Holden: A friend of mine shot him in the face.
We live in a Golden Age of TV, where the degree of product offered by the various streaming services can be overwhelming at times and, with an over-abundance of quality on Amazon Prime and Netflix alone, it is easy to overlook shows that haven’t enjoyed the same degree of popularity as, perhaps, Game of Thrones and Stranger Things.
The Expanse is an science fiction TV show that has been quietly plugging away for several years now, first for the Syfy Channel (which cancelled the show after Season 3 due to low viewing figures) and then in its shiny new home when Amazon picked it up and commissioned a Season 4 and, set to premiere soon on the 16th December 2020, a Season 5.
If you haven’t been watching The Expanse (and judging by its pre-Amazon viewing figures, that’s a distinct possibility), you’ve been missing out on one of the best pieces of SF I’ve ever happened to stumble across in any medium.

The Expanse is an science fiction TV show that has been quietly plugging away for several years now, first for the Syfy Channel (which cancelled the show after Season 3 due to low viewing figures) and then in its shiny new home when Amazon picked it up and commissioned a Season 4 and, set to premiere soon on the 16th December 2020, a Season 5.
If you haven’t been watching The Expanse (and judging by its pre-Amazon viewing figures, that’s a distinct possibility), you’ve been missing out on one of the best pieces of SF I’ve ever happened to stumble across in any medium.

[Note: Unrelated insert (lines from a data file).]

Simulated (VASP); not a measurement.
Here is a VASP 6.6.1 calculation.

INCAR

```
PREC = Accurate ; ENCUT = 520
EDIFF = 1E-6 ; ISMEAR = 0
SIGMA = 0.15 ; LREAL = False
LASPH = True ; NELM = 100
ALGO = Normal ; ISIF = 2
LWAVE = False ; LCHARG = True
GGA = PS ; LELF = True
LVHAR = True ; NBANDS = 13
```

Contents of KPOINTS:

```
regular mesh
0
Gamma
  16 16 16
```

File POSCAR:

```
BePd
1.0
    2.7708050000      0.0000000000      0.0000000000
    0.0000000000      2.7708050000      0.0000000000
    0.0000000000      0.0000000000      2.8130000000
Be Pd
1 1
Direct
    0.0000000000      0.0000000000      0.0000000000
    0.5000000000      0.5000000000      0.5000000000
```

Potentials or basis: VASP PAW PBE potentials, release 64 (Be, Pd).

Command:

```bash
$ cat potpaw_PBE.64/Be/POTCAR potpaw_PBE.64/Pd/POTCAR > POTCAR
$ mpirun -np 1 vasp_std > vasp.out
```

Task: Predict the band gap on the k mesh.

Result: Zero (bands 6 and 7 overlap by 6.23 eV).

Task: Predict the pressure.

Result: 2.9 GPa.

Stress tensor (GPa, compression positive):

Set in some distant future when mankind has colonised the solar system, The Expanse is SF in the style of Alien or Firefly – a roughly realistic future setting that steers clear of Star Trek and Star Wars style cartoon excesses. Earth is now a United Nations-run world with high levels of unemployment, but an abundance of natural resources that Mars, its former colony, can only envy. Mars, in turn, is a competing power, technologically superior to Earth in certain respects, and more driven through its Sparta-like zeal to overcome the challenges of living on the red planet where nothing comes for free. Its people work together for the common good, making harsh sacrifices for their dream of eventually leaving a terraformed planet to their grandchildren.
In-between Earth and Mars is the ‘Belt’ – a loosely aligned collection of habitable asteroids, space stations and frontier settlements of people who mine valuable deposits in the asteroid belt and the moons of Jupiter and Saturn. While theoretically independent to a degree, in the same way that the Wild West frontier was independent until civilization caught up with it, the Belters are by and large submissive to the military might of Earth and Mars, and very much resent the fact.
At the beginning of Season 1, tensions between these three powers are strained and peace is a fragile thing between Earth and Mars, the two ‘superpowers’ who seem convinced that conflict is inevitable, as their fleets (Earth’s being far more numerous, but Mars’s ships more sophisticated) hover in position, waiting for the first slip that might send them into mutually self-destructive conflict.
Season 1 opens then with three parallel storylines that will eventually come together into a bigger story that will dominate the show as a whole. Each of these stories takes on a different genre.
We get space opera - Alien style - when we are introduced to the crew of the ramshackle space-freighter, Canterbury: James Holden (Steven Strait), Naomi Nagata (Dominique Tipper), Alex Kamal (Cas Anvar), and Amos Burton (Wes Chatham), who are reluctantly obliged to respond to a distress call in deep space that turns out to be a trap with disastrous consequences for the Canterbury.
We get a police procedural on the space station Ceres, where Blade Runner-style cop Joe Miller (Thomas Jane) is given a hopeless job to track down a missing woman called Julie Mao (Florence Faivre), the estranged daughter of one of the richest and most powerful tycoons in the solar system.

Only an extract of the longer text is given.